Index
Hash Indexes
Hash Indexes are generally good in key-value stores, where you want to check if a value exists in a set. For almost any other case, you’ll probably want to use a B-Tree.
Hash Indexes are an index that hashes some key which produces a 32-bit integer. This integer is then placed inside a bucket, where it resides until it is queried for.
At some point, a bucket may be split into two, as it has too many entries. Additional storage is requested by the index, and a bucket is split into two.
Performance vs B-Tree Index
The B-Tree index is smooth, as it increases more incrementally in size.
The Hash Index is like a staircase, it allocates more in size and then stays at that size until it needs to allocate more.
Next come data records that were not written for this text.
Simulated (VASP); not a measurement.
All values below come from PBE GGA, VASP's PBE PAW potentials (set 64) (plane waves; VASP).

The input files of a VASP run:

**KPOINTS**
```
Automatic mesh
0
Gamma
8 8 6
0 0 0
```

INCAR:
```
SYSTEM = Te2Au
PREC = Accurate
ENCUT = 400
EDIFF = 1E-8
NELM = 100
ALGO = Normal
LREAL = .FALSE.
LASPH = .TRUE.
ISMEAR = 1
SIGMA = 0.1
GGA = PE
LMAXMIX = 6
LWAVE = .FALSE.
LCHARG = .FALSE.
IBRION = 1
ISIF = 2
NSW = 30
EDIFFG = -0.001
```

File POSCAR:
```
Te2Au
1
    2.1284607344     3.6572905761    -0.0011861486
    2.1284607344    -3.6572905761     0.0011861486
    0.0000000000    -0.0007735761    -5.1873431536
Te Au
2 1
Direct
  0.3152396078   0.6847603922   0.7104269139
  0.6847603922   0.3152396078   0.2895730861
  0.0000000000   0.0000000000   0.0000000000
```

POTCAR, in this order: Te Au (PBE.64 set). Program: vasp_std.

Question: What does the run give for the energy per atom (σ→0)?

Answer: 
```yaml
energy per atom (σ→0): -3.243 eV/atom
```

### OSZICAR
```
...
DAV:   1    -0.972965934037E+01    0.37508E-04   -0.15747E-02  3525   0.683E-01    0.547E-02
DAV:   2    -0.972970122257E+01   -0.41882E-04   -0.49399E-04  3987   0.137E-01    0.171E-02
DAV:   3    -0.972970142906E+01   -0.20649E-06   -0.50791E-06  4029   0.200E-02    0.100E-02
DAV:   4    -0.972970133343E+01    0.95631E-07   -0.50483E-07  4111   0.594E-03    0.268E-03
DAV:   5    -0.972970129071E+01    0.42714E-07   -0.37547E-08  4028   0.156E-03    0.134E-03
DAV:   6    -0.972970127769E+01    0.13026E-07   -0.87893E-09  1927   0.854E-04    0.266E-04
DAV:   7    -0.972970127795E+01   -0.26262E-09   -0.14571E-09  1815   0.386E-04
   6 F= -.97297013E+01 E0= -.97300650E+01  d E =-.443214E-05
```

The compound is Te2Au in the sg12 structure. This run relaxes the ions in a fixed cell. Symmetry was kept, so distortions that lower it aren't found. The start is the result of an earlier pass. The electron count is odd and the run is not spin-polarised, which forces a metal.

The size of the indexes before reindexing:
db= \di+ shorturl*
Name │ Type │ Table │Size
─────────────────────────┼───────┼──────────┼────────
shorturl_key_btree_index │ index │ shorturl │ 73 MB
shorturl_key_hash_index │ index │ shorturl │ 37 MB
shorturl_url_btree_index │ index │ shorturl │ 53 MB
shorturl_url_hash_index │ index │ shorturl │ 36 MB
Size after reindexing
db= REINDEX TABLE shorturl;
REINDEX
db= \di+ shorturl*
Name │ Type │ Table │ Size
─────────────────────────┼───────┼──────────┼───────
shorturl_key_btree_index │ index │ shorturl │ 56 MB
shorturl_key_hash_index │ index │ shorturl │ 32 MB
shorturl_url_btree_index │ index │ shorturl │ 41 MB
shorturl_url_hash_index │ index │ shorturl │ 32 MB
Inserting rows to a table indexed by a hash index is about 10% faster on postgres.
Reads were about 500% faster, though.
That being said, here are some limitations:
Hash indexes cannot be used for unique constraints:
sdb= CREATE UNIQUE INDEX shorturl_unique_key ON shorturl USING hash(key);
ERROR: access method "hash" does not support unique indexes
Or multiple columns:
db= CREATE INDEX shorturl_key_and_url ON shorturl USING hash(key, url);
ERROR: access method "hash" does not support multicolumn indexes
Nor sorted indexes:
db= CREATE INDEX shorturl_sorted_key ON shorturl USING hash(key desc);
ERROR: access method "hash" does not support ASC/DESC options
or cluster a table:
db= CLUSTER shorturl USING shorturl_url_hash_index;
ERROR: cannot cluster on index "shorturl_url_hash_index" because access method does not support clustering
or range lookups:
db= EXPLAIN (COSTS OFF) SELECT * FROM shorturl WHERE key BETWEEN '1' AND '2';
QUERY PLAN
────────────────────────────────────────────────────────────────────────────────
Gather
-> Seq Scan on shorturl
Filter: ((key >= '1'::text) AND (key <= '2'::text))
or ORDER BY
queries:
db= EXPLAIN (COSTS OFF) SELECT * FROM shorturl ORDER BY key LIMIT 10;
QUERY PLAN
─────────────────────────────────────────────────
Limit
-> Gather Merge
Workers Planned: 2
-> Sort
Sort Key: key
-> Parallel Seq Scan on shorturl
(6 rows)